Kong: Skull Island stars Tom Hiddleston, Brie Larson, Samuel L. Jackson, John Goodman and John C. Reilly. It is the second modern iteration of the legendary ape (the first being the 2005 King Kong from director Peter Jackson), and it tells the story of Kong from a completely new perspective.
Set in 1973 Kong: Skull Island follows a group of scientists led by Bill Randa (Goodman) who are searching for a mythical island that he believes holds incredible secrets. His team is escorted into this unknown territory by a group of soldiers fresh off of their tour in Vietnam. This group of jarheads is lead by Preston Packard (Jackson), a man who thinks of his men and his mission ahead of anything else. To round out this intrepid troupe Randa enlists James Conrad(Hiddleston), a disillusioned former British Special Air Service Captain and Mason (Larson), a war photographer who somehow instinctively smells a story when she hears about this expedition. What they find when they reach the island will change their lives and will impact the future of the world forever.

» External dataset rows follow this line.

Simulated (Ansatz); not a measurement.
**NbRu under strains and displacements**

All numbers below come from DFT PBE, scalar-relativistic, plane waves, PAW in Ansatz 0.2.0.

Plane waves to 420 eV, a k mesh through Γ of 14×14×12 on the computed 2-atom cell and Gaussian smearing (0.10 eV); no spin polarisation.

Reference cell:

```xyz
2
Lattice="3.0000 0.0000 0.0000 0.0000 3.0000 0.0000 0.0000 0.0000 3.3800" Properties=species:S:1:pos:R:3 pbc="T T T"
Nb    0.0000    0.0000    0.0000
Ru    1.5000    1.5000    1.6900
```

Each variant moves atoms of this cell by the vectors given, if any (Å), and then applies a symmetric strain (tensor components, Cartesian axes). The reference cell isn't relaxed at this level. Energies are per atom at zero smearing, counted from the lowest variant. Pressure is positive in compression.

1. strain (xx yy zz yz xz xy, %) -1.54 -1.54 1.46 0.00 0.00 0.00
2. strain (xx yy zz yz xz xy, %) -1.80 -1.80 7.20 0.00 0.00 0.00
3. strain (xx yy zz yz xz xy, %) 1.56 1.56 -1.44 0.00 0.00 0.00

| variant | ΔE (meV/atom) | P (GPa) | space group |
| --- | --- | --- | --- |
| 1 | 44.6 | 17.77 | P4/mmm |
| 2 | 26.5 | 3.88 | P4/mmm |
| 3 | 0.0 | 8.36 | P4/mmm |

Kong: Skull Island is one of the most fun times at the cinema I’ve had in a long time. From the gorgeous cinematography which balances beauty and terror in equal measure to the intense score, there are so many aspects going for Kong: Skull Island none more prevalent than its titular hero Kong. The legendary ape created all the way back in 1933 has never looked so impressive than he does in Kong: Skull Island. He exudes incredible levels of intensity, and it flies off the screen leaving a lasting impression. This, however, is one of the issues of the film because when Kong isn’t on screen, you miss him. Now, this isn’t on the same level as Godzilla, but there are sections of Kong: Skull Island where he isn’t there, and he’s missed, and this is due to the degree of personality Kong has throughout the film.
On the flipside of that, the personalities of the human cast are varying in their levels of impressions. Hiddleston is decent as James, another superhuman soldier that can do unbelievable actions against beasts he has never had any experience with before, there’s an element of Indiana Jones about him, it’s fun but nothing original. On the Indiana Jones part, Brie Larson’s character Mason is similar to Karen Allen; she’s fearless and funny and equally as bold as the boys, once again sadly she’s nothing new.
The more nuanced and exciting characters include Packard who is all kinds of messed up, and as usual, Jackson brings a lot of madness to his character. The best of the bunch though is easily John C. Reilly’s character Hank who has been stuck on the island for decades. He has some of the best dialogue and stops the film from taking itself too seriously. The best parts of Kong: Skull Island though are the action set pieces, they are stunning and awe-inspiring when you are watching Kong rip other monsters in brutal fashion.
When all is said and done Kong has once again cemented himself as King, Kong: Skull Island is a fun, but flawed film and if I can recommend one more thing to audiences it is this: stay until after the credits. You won’t regret it.